It is time for HTPC enthusiasts to rejoice! Videolan announced the availability of VLC 1.1.0 a couple of days back. VLC's popularity soared in the mid-2000s when standard definition videos were all the craze, and CPUs were powerful enough to easily decode them. Over the last few years, many people have built up a big library of high definition videos, and one of the complaints against VLC was the fact that all the inbuilt codecs relied completely on the CPU horsepower for decoding. Even the most powerful modern day multi-core processors have trouble decoding HD videos [Clarification: 'trouble' with CPU decoding might mean dropped frames, stutters, sudden spikes in CPU usage and kicking in of the CPU fan etc. These are more noticeable in single threaded decoder implementations].

HTPC users with GPUs capable of accelerating HD video decode initially relied on the bundled software (from Cyberlink / ArcSoft / Corel). However, the bloatware and container restrictions imposed by these players led enthusiasts to other open source projects such as Media Player Classic - Home Cinema (MPC-HC). These tapped into the GPU capabilities using DXVA / DXVA2 APIs on Windows and VAAPI on Linux. The extent of support provided in these APIs depended on the GPU vendor. Historically, Nvidia has provided much better support than ATI, while Intel was lagging behind for quite some time till late last year. This is evident from one of the popular blog posts used as a reference by people wanting to get DXVA working on their GPUs. Users of MPC-HC also had to deal with external codec packs such as CCCP. In addition, a large number of options had to be set up correctly in order to get GPU decoding to work. There was an urgent need for the big player in this space to come to the party, and Videolan has done that exactly with the 1.1.0 release of the VLC Media Player.

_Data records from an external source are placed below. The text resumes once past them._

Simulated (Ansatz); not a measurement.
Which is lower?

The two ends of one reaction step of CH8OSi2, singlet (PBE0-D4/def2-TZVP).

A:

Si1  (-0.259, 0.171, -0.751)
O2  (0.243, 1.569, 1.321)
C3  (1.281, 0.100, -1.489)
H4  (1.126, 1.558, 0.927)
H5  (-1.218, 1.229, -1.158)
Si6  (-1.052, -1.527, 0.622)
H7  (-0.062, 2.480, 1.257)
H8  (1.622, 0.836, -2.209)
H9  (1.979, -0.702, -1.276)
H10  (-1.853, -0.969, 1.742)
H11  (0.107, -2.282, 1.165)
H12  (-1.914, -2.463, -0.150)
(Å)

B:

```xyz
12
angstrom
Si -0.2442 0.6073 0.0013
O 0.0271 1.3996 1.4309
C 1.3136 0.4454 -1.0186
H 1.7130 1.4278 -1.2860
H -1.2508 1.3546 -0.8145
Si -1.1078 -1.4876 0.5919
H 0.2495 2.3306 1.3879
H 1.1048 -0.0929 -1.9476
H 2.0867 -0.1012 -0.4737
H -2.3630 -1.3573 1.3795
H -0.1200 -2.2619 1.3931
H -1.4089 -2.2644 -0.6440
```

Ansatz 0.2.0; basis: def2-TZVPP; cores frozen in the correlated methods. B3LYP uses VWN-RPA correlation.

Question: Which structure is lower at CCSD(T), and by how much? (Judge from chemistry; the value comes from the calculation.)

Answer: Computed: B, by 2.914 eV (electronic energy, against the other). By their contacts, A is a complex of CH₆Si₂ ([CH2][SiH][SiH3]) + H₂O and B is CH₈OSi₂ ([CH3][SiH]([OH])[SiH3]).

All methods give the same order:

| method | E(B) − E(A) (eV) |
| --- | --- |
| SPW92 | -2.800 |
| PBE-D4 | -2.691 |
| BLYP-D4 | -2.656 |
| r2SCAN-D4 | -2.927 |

However, all is not well yet in VLC land. Videolan supplied the caveat that the experimental GPU acceleration would work only on Nvidia GPUs as of now. They cited troubles with the ATI drivers and the lack of access to a Intel IGP as the reason for not being able to support non-Nvidia platforms with confidence. With a core developer team of just 5 people, coupled with the fact that most of them are not Windows developers, it is hard to find fault with that reasoning.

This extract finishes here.